Hi, all.
Py_UNICODE has been deprecated since PEP 393 (Flexible string representation).
wchar_t* cache in the string object is used only in deprecated APIs.
It waste 1 word (8 bytes on 64bit machine) per string instance.
The deprecated APIs are documented as "Deprecated since version 3.3,
will be removed in version 4.0."
See https://docs.python.org/3/c-api/unicode.html#deprecated-py-unicode-apis
But when PEP 393 is implemented, no one expects 3.10 will be released.
Can we reschedule the removal?
My proposal is, schedule the removal on Python 3.11. But we will postpone
the removal if we can not remove its usage until it.
I grepped the use of the deprecated APIs from top 4000 PyPI packages.

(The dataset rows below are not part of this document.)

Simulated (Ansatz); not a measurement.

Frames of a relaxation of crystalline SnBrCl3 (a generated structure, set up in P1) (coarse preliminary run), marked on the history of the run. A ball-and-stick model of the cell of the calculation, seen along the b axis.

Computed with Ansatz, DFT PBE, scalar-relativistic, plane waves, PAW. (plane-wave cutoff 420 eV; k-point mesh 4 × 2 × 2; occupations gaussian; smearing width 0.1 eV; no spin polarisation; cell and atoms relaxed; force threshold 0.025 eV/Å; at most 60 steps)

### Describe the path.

result: https://github.com/methane/notes/blob/master/2020/wchar-cache/deprecated-use
step: https://github.com/methane/notes/blob/master/2020/wchar-cache/README.md
I noticed:
* Most of them are generated by Cython.
* I reported it to Cython so Cython 0.29.21 will fix them. I expect
more than 1 year
between Cython 0.29.21 and Python 3.11rc1.
* Most of them are `PyUnicode_FromUnicode(NULL, 0);`
* We may be able to keep PyUnicode_FromUnicode, but raise error when length>0.
Regards,
--
Inada Naoki